Relief with a Dancing Maenad

Marble, Roman, Augustan period, ca. 27
B.C.-A.D. 14.
Copy of a Greek relief of ca. 425-400
B.C. attributed to Kallimachos
Fletcher Fund, 1935 (35.11.3)
Mary and Michael Jaharis Gallery
This relief shows a maenad, a female follower of Dionysos, god of wine. The maenad is someone who is especially susceptible to the divine frenzy Dionysos inspires through wine. In the relief, she is dancing to some hypnotic music we can only imagine. As she dances, the fabric of her dress moves with her; look at the rippling movement of the hem above her feet. The dress is fanciful, but highly expressive. In some places it clings tightly to her body; in others, it flutters in artful patterns.

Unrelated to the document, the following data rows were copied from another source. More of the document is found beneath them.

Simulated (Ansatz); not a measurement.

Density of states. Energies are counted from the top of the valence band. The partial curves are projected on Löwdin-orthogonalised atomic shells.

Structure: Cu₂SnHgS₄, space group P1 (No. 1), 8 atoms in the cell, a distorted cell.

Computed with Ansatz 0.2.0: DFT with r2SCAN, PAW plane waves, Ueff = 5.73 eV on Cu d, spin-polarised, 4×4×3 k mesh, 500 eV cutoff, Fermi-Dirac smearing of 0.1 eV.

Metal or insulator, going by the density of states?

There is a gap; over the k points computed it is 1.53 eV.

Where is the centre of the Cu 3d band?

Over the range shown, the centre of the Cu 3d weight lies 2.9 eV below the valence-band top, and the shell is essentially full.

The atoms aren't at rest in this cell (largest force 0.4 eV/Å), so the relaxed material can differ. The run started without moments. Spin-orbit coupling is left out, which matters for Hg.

While this maenad dances, she bows her heavy-looking head and seems not to see out of her eyes; there is something very serious about her experience of Dionysos. In Euripides’ tragedy Bacchae, women possessed by Dionysos dance with vigor. They also tear animals apart and dismember Pentheus, the king of Thebes who refused to welcome the god into his city. Euripides describes them in this lyric:

When the ebony flute, melodious
and sacred, plays the holy song
and thunderously incites the rush of women
to mountain, to mountain,
then, in delight, like a colt with its mother
at pasture, she frolics, a light-footed Bacchant.